Received: 24 February 2010
Accepted: 16 April 2010

Abstract

Aims. We are carrying out a physical and chemical study of the protostellar envelopes in a representative sample of IM Class 0 protostars. In our first paper we determined the physical structure (density-temperature radial profiles) of the protostellar envelopes. Here, we study the CO depletion and N₂H⁺ deuteration.

Methods. We observed the millimeter lines of C¹⁸O, C¹⁷O, N₂H⁺ and N₂D⁺ towards the protostars using the IRAM 30m telescope. Based on these observations, we derived the C¹⁸O, N₂H⁺ and N₂D⁺ radial abundance profiles across their envelopes using a radiative transfer code. In addition, we modeled the chemistry of the protostellar envelopes.

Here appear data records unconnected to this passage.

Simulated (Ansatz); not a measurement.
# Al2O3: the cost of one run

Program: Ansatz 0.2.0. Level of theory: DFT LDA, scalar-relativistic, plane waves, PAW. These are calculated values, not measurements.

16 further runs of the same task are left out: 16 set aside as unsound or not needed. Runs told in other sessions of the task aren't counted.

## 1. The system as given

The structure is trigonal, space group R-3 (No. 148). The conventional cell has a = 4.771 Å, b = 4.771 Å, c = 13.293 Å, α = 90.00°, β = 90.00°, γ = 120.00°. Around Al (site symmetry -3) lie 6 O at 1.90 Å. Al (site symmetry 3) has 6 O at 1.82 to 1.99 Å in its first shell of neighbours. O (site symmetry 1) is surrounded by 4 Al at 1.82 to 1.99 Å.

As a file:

Results. All the C¹⁸O 10 maps are well fit when assuming that the C¹⁸O abundance decreases inwards within the protostellar envelope until the gas and dust reach the CO evaporation temperature, ≈20-25 K, where the CO is released back to the gas phase. The N₂H⁺ deuterium fractionation in Class 0 IMs is [ N₂D⁺] /[ N₂H⁺] = 0.005–0.014, two orders of magnitude higher than the elemental [D/H] value in the interstellar medium, but a factor of 10 lower than in prestellar clumps. Chemical models account for the C¹⁸O and N₂H⁺ observations if we assume the CO abundance is a factor of ~2 lower than the canonical value in the inner envelope. This could be the consequence of the CO being converted into CH₃OH on the grain surfaces prior to the evaporation and/or the photodissociation of CO by the stellar UV radiation. The deuterium fractionation is not fitted by chemical models. This discrepancy is very likely caused by the simplicity of our model that assumes spherical geometry and neglects important phenomena like the effect of bipolar outflows and UV radiation from the star. More important, the deuterium fractionation is dependent on the ortho-to-para H₂ ratio, which is not likely to reach the steady-state value in the dynamical time scales of these protostars.